Former chief whip Winterton demands voice for English regions in Brexit talks

Labour and Brexit

The government must publish its secret analysis of the economic impact of Brexit, the former chief whip said today, as she demanded a voice for the UK regions in talks with the EU.

Rosie Winterton, sacked last month, made one of her first interventions as a backbencher as she called on ministers to reveal the varying scenarios for trade and the impact on the regional economy as she warned of the dangers of a “London-centric debate”.

Winterton, who made way for former minister Nick Brown when Jeremy Corbyn carried out his post-conference reshuffle, also spoke at prime minister’s questions this week in a sign that she will use her experience and respect across the party to speak out from the backbenches.

Today Winterton, who is MP for Doncaster Central, demanded Brexit talks include a new figurehead to provide a voice for English communities outside London in the same way as the people of Scotland, Wales and Northern Ireland are being represented by devolved leaders, who held a summit with Theresa May last month.

May’s summit for the leaders of the home nations – Carwyn Jones, Wales’ Labour first minister, Nicola Sturgeon, Scotland’s first minister, Arlene Foster and Martin McGuinness, first minister and deputy of Northern Ireland – was ultimately seen as a failure because she failed to clear up major uncertainties over the detail of Brexit but Winterton says the existence of the event shows why there needs to be a voice for English people outside the capital.

“The devolved administrations’ reaction to last week’s meeting with No 10 showed that ministers had failed to honour initial commitments to secure a UK-wide approach to negotiations,” she wrote in the Times Red Box email.

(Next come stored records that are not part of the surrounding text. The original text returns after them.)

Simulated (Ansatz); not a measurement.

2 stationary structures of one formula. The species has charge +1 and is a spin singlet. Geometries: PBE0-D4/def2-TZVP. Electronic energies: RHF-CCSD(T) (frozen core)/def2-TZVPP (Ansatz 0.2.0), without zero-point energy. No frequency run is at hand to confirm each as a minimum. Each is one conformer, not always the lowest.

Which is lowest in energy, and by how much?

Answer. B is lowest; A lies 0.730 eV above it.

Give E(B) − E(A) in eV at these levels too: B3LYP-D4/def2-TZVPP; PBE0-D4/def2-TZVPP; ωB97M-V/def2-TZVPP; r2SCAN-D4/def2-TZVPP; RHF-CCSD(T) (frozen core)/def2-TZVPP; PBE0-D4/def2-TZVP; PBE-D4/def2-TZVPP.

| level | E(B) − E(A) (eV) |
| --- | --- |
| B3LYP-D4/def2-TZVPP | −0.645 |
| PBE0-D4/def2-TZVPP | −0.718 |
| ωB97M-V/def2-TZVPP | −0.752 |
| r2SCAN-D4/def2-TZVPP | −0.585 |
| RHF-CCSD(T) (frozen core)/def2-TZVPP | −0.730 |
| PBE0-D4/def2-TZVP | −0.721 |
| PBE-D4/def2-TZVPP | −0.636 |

“Regions should self-select a council leader to represent them alongside the Welsh, Northern Irish, Scottish and London leaderships. They should be a direct voice for local businesses and communities.”

Winterton also wants ministers to disclose the information they hold on how Brexit will affect towns and villages around England.

“The decisions ministers are discussing over single market access, the customs union, equivalence regimes and our decision-making influence are not abstract but acutely important for regional economies…

“The government must publish the analysis it is conducting internally about the economic impact of Brexit and the different trading options under consideration, and alongside this they must publish regional impact assessments, showing what will happen if trade barriers are erected but also evidence of any potential gains from future trade deals. These should be scrutinised by the Office for Budget Responsibility.”